It's Apparently Legal For Employers to Discriminate Against Applicants With Dreadlocks

Just a week after Marc Jacobs sent his models down the runway in multicolored dreadlocks at New York Fashion Week, news broke that the US Court of Appeals found that employers have a right to discriminate against applicants who wear that very same hairstyle.

The federal case began when Chastity Jones of Mobile, AL, came forward about an experience she had with a human resources manager in 2010. Chastity had already received a job offer from Catastrophe Management Solutions (CMS) when the human resources manager, a white woman, probed Chastity about her dreadlocks. According to Chastity, the manager said dreadlocks "tend to get messy, although I'm not saying yours are, but you know what I'm talking about." After Chastity said she did not intend to change her hair, the job offer was suddenly revoked.

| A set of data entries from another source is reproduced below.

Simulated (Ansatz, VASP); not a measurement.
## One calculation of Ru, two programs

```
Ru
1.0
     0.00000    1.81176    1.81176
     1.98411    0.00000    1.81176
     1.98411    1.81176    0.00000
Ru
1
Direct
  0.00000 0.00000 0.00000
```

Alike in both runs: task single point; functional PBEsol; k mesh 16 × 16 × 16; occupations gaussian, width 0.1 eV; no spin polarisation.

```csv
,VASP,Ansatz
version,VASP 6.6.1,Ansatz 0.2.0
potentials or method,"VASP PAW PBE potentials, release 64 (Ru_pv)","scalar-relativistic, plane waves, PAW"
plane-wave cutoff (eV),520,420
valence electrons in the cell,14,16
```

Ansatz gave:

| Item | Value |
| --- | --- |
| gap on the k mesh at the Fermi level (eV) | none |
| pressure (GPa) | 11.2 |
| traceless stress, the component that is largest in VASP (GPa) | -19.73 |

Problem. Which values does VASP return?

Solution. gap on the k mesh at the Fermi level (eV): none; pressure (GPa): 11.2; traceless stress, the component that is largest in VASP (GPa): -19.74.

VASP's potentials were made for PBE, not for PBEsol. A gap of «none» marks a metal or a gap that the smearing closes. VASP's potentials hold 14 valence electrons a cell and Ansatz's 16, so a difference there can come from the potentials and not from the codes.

After the incident, Chastity filed a lawsuit with the Equal Employment Opportunity Commission (EEOC) and ultimately argued that she was racially discriminated against since her hairstyle is "physiologically and culturally associated with people of African descent" and "can be a determinant of racial identity."

In the end, the US Court of Appeals shot down Chastity and the EEOC's argument and ruled in favor of CMS on Sept. 15, declaring that CMS was not being racially discriminatory. Judge Adalberto Jordan emphasized that CMS was instead focusing on grooming and cleanliness as opposed to the hairstyle itself and its cultural implications.

Though the judge's final ruling can be — and is being — debated, the fact that the human resources manager was so swayed by Chastity's hair and not her qualifications is something worth questioning.